If Hugh's advice really helps you, you're probably not a creative person anyway... Hugh MacLeod's audio book Ignore Everybody contains some good ideas to be sure. The main problem is that most of the ideas expressed are so pedestrian that they amount to basically common sense. The other major downside to the audio version specifically is that the narrator's voice is extremely annoying, especially when he is reading Hugh's comic (which don't hold up at all without the drawings). My advice: read his blog, save your money.
Creativity Truths - Distilled and Potent! If you really want to know the truth about creativity, from a very personal perspective, this is the book for you. Hugh lists 39 ways he has become creative, and how you can to! Very insightful and useful, even as a pep talk, for creative individuals. Highly recommended.

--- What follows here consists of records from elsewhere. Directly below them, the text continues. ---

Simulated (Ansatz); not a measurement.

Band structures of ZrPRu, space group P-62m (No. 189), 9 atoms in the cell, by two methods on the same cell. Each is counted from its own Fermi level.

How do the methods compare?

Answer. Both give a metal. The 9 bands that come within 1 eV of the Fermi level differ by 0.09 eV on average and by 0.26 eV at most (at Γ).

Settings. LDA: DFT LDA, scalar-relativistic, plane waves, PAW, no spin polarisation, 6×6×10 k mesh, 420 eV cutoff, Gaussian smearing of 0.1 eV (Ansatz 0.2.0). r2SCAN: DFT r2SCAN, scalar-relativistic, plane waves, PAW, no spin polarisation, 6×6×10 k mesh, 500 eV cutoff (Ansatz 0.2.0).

Read the library copy twice, then came back to buy my own I don't normally pile on when a book has more than 20 reviews already, but the distribution of reaction here is a bit unusual so I thought I'd add one more five-star vote. I love this book. I've looked at it a dozen times in the bookstore and never carried it out; kept thinking I could get it all for free. I follow Hugh's blog. I am a professional artist. I know this stuff.
And I can't be reminded enough. I read the book straight through, then reread Orbiting the Giant Hairball, which covers some of the same material in a corporate setting, and then back to Ignore Everybody, pretty much in one evening. I wanted to see how the two books covered the territory. They're similar, and if you hated Hairball, stay away from MacLeod. I'm juiced. I'm supported, encouraged, permissioned, understood.
There are, I suppose, creative people who are surrounded by encouraging, supportive communities, people who have adequate sales from their creative output (and sometimes that's a regular paycheck) to never worry if they're doing the right work (or partners with good benefit programs), who live free of the fear of having their ideas knocked off on another continent. There must be such people. I've never met them, but they must exist.
For the rest of us, there are books. Ignore Everybody is the latest. Art and Fear is my favorite, the one I carry when I fly because it's small and can be finished in the amount of time it takes to fly anywhere. Ignore Everybody will sit right next to it on the shelf. Hairball is there, although I'm not in corporate anymore. Jessica Hagy sits on the same shelf, and If you only knew how much I smell you, and George Leonard's Mastery, and Brian Andreas.
It's not clear to me why this book was shelved, and perhaps sold, as a business creativity book. I would have expected to find it closer to The Artist's Way. On one hand, creativity is creativity, but on the other, there's a difference between making art and making business. Ignore Everybody is more about the personal elements of creativity--getting your head and your behavior out of the way.
Michael Pollan sums his own work up in seven words--eat food, mostly plants, not too much--and doesn't let that stop him selling yet another book. What does it matter that MacLeod can do the same thing?
Now go to your studio and make stuff.
Trite and Boring this book is completely trite and boring. its very short and is just a collection of cookie cutter pieces of advice. I feel like I've been ripped off!
>>>>WARNING!!!<<< This book is saturated in profanity. I was disappointed in the author's inability to express his message in a "clean" manner. I bought this for my networking group and was embarrassed when I listened to it. I returned to Amazon and they gladly took it back.